A Scanner
iterates over a Dataset's fragments and returns data
according to given row filtering and column projection. A ScannerBuilder
can help create one.
Scanner$create()
wraps the ScannerBuilder
interface to make a Scanner
.
It takes the following arguments:
dataset
: A Dataset
or arrow_dplyr_query
object, as returned by the
dplyr
methods on Dataset
.
projection
: A character vector of column names to select columns or a
named list of expressions
filter
: A Expression
to filter the scanned rows by, or TRUE
(default)
to keep all rows.
use_threads
: logical: should scanning use multithreading? Default TRUE
use_async
: logical: should the async scanner (performs better on
high-latency/highly parallel filesystems like S3) be used? Default FALSE
...
: Additional arguments, currently ignored
ScannerBuilder
has the following methods:
$Project(cols)
: Indicate that the scan should only return columns given
by cols
, a character vector of column names
$Filter(expr)
: Filter rows by an Expression.
$UseThreads(threads)
: logical: should the scan use multithreading?

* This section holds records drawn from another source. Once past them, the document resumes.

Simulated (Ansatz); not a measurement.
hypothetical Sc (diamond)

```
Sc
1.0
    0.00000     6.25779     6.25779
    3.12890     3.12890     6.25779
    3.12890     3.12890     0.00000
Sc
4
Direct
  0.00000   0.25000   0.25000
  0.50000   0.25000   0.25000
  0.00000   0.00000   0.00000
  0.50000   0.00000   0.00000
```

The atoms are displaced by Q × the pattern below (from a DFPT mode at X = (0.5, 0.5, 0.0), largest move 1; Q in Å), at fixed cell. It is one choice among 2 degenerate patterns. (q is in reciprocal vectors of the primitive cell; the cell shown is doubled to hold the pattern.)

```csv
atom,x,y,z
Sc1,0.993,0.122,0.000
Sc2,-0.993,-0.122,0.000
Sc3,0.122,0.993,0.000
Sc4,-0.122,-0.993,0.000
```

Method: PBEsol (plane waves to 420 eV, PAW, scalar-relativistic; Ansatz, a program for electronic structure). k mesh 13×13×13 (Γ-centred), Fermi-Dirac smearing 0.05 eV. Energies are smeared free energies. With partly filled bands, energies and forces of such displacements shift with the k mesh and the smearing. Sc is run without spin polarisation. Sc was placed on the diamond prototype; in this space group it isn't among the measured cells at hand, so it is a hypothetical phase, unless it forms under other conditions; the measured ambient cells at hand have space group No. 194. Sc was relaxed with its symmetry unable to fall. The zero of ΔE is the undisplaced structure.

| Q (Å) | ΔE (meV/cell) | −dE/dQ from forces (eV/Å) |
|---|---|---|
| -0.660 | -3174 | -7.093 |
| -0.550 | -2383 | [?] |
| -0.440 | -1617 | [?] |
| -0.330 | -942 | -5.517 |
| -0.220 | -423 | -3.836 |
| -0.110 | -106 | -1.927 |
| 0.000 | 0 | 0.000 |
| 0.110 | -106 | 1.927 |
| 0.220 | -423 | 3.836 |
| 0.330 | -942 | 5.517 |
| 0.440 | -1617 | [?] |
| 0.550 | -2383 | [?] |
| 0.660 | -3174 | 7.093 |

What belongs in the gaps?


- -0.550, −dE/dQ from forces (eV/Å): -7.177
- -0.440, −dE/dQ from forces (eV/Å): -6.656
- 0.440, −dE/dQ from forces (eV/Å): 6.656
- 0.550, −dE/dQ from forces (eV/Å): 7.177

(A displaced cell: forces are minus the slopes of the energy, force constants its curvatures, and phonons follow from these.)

The method's default input is TRUE
, but you must call the method to enable
multithreading because the scanner default is FALSE
.
$UseAsync(use_async)
: logical: should the async scanner be used?
$BatchSize(batch_size)
: integer: Maximum row count of scanned record
batches, default is 32K. If scanned record batches are overflowing memory
then this method can be called to reduce their size.
$schema
: Active binding, returns the Schema of the Dataset
$Finish()
: Returns a Scanner
Scanner
currently has a single method, $ToTable()
, which evaluates the
query and returns an Arrow Table.